Why is it so hard for him to just admit he was wrong?
Nobel Prize–winning economist Paul Krugman is one of the most influential individuals in his field, which means people listen when he talks about bitcoin. Unfortunately, most of what he has had to say about the cryptocurrency over the years has been misguided, uninformed, or just plain wrong.
It’s sometimes difficult for the average person to understand what economists and politicians are talking about when they debate policy, but the value proposition of bitcoin can be easily understood by anyone through its NgU technology (NgU is an abbreviation of Number Go Up and is a meme based around bitcoin’s deflationary monetary policy). While Krugman has stated that his 1998 prediction that “the Internet’s impact on the economy [would be] no greater than the fax machine’s” was supposed to be a fun and provocative thought experiment, it may be much more difficult to explain away his many confused and oftentimes arrogant takes on bitcoin over the past ten years.

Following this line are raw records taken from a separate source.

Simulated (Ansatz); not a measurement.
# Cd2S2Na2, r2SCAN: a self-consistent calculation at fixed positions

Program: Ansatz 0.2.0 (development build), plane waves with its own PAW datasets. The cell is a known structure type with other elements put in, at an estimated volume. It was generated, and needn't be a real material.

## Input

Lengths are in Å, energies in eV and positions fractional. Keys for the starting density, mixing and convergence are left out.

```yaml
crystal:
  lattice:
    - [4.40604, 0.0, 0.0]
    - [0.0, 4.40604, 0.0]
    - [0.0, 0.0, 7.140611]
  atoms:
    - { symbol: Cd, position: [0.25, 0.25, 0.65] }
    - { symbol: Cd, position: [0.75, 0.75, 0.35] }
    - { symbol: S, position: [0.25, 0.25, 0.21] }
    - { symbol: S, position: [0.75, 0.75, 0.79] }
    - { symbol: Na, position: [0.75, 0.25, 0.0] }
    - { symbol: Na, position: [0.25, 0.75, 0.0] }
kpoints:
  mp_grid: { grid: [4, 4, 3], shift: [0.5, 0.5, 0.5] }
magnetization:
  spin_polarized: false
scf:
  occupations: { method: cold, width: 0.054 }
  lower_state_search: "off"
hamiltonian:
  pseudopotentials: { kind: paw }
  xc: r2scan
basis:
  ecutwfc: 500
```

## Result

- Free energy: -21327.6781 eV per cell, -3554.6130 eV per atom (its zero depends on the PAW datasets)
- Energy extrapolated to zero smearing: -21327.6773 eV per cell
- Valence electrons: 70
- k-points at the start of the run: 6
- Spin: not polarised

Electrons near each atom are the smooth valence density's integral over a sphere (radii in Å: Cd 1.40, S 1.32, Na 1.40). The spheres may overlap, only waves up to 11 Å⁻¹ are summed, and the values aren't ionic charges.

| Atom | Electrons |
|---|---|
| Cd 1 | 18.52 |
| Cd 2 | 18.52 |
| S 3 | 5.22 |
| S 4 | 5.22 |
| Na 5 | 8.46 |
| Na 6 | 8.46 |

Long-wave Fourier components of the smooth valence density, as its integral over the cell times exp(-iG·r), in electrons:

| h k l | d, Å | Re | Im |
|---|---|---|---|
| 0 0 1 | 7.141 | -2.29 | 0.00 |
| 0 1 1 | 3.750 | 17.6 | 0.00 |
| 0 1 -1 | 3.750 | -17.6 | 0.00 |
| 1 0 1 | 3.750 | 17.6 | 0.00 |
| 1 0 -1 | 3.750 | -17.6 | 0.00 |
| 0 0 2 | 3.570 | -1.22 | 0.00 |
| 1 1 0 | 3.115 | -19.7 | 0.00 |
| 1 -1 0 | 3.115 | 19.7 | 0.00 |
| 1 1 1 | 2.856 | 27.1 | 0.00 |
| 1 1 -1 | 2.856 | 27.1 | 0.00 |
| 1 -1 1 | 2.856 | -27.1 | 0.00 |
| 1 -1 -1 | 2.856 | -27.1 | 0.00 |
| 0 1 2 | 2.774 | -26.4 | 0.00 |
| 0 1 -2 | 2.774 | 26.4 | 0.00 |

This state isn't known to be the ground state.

Krugman first wrote about bitcoin in The New York Times back in September 2011. In this post, Krugman mainly compared bitcoin to gold in a rather negative light. “To the extent that the [bitcoin] experiment tells us anything about monetary regimes,” he wrote, “it reinforces the case against anything like a new gold standard—because it shows just how vulnerable such a standard would be to money-hoarding, deflation, and depression.”
In other words, Krugman made a moral case against the adoption of bitcoin as money. In Krugman’s telling, a bitcoin standard would make the world much worse off because bitcoin has a fixed supply and central bankers would not be able to increase the money supply to stimulate the economy during economic recessions.
Even if you accept the idea that the world would be much better off under a more inflationary monetary system where central bankers have the power to stabilize the economy (I don’t), individuals tend to respond to incentives related to the betterment of their own lives, not necessarily the greater good of society. If holding bitcoin theoretically makes the world as a whole a bit worse off but acts as a better form of savings for an individual, is the average person going to choose to put his savings in fiat currencies that lose value over time out of the kindness of his own heart, or will he choose to just hold bitcoin? It’s also important to remember that the entire point of bitcoin is to persist in the face of governments that try to force their citizens into only using the government-approved form of money.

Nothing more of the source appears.